3 DAYS TO KILL (2014)

FEBRUARY 27, 2014

I can say with all sincerity that 3 DAYS TO KILL was one of the worst action films I have seen in recent years, if not my entire life. No Joke. 


Trust me, I like dumb action films and Luc Besson has made some great ones. Done right, you can switch off your brain and they can be enjoyable and entertaining. 


Not this movie. 


Tedious is the first word that comes to mind. 


For one of the simplest premises in recent years (aka “Hey Kevin Costner, hunt down this terrorist”) it seems more fixated on his relationship with his daughter than the actual plot. As a matter of fact, major characters just disappear for extended lengths of times (including the main antagonist) as the movie comes to a grinding halt so Costner can teach his daughter (Hailee Steinfeld) how to ride a bike and not get raped by effeminate French boys. 


When there is action, it is uninspired and lackluster. To make matters worse, the title doesn’t seem to have any relevance to the story. SPOILER ALERT: Costner is dying but he’s given 3 months to live and then there’s a cure but nothing is said about how many shots he needs of it or how it exactly helps him. 

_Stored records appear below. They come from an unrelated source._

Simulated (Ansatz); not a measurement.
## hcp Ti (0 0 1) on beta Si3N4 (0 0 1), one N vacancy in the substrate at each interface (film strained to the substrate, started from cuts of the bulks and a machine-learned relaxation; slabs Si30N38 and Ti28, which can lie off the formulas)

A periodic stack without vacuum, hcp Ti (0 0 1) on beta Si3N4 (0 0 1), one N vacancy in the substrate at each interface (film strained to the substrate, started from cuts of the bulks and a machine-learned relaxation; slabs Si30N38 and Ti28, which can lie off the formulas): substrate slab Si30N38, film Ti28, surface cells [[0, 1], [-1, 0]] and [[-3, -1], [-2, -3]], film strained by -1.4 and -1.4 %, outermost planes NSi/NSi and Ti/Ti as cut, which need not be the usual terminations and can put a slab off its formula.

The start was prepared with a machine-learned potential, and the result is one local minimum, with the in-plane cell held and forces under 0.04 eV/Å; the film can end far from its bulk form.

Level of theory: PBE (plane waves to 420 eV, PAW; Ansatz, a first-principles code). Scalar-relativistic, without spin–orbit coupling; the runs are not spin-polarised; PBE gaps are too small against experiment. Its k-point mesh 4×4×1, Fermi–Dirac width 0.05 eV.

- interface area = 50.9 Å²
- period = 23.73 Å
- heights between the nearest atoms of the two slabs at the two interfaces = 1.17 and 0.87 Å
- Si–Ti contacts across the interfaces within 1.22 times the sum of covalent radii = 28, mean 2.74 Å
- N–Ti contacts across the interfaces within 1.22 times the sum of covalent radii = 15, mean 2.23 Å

These injections make him dizzy whenever his heart rate goes up, but if he drinks copious amounts of vodka it stabilizes him. However ludicrous that sounds here, it’s far worse in the film because it’s never consistent. There are times his heart would be racing that it doesn’t affect him and other times when he’s lying down relaxing and it does. 


Also, just from a logic standpoint, wouldn’t you carry a flask of vodka with you at all times in case one of these sudden attacks came on, so you weren’t essentially crippled while trying to save your daughter! 


Uggghhhhhh…I’ve already spent too much time talking about this movie. Folks, it’s bad. It could have been fun if time was spent focusing the script but it wasn’t and we’re left with an almost 2 hour movie that feels like it takes “3 Days To Watch.”